The L3 interconnect is not in vlan 10. You would generally make it a routed link ie. it wouldn't be in any vlans because it doesn't need to be. All the L3 link is for is so the distribution switches can exchange routes and advertise routes to any other L3 devices. Optionally instead of a routed link it could be a dedicated vlan ie. one not used for anything else just for ds1 and ds2 to peer with each other but if you can i would generally use routed links.

If you did use a dedicated vlan for peering then you would need SVIs for that vlan on each switch ie. ds1 and ds2 but there is no need for HSRP configuration as there are no end devices in this vlan.

Jon

View solution in original post

If the uplink from as1 to ds1 fails then yes both ds1 and ds2 become active for vlan 10. However from the perspective of as1 this is not an issue because as1 only has the uplink to ds2 left so it just forwards all client traffic to that switch.

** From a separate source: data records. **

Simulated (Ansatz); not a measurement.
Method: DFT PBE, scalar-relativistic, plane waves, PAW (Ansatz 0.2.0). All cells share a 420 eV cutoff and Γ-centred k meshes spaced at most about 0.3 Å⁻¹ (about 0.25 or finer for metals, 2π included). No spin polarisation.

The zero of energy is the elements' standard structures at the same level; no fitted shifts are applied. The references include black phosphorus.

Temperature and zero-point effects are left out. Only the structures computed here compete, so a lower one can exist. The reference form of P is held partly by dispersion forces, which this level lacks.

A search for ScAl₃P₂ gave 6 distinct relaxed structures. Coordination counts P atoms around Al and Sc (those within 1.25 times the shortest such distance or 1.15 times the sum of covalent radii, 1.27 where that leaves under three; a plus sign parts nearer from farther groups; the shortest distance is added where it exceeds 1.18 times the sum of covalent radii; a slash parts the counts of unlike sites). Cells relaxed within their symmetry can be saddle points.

This is also partly why in this design you limit vlans to specific access-layer switches. If you look at the diagram you posted you'll see that each access-layer switch has different vlans on it. No vlan occurs on more than one access-layer switch. And it means that you only have HSRP hellos going between ds1 and ds2 for each vlan via the specific access-layer switch responsible for that vlan.

Jon

View solution in original post

8 Replies 8

Jon Marshall
Hall of Fame
Hall of Fame

The key thing with this design using the L3 interconnect is as you say, both uplinks are forwarding. So if one of the uplinks fails traffic is immediately sent over the other link. Not only does this provide fast  failover it also allows you to use the full bandwdith from of the uplinks for each vlan.

With the L2 etherchannel interconnect between the distro switches the normal setup is that one of the uplinks from the access-layer switch is blocked or blocked per vlan more specifically. If the link fails then you are relying on STP to unblock the other link for those vlans.

Now with RSTP or STP with uplinkfast the failover is comparable but you still don't get the full bandwidth from the access-layer.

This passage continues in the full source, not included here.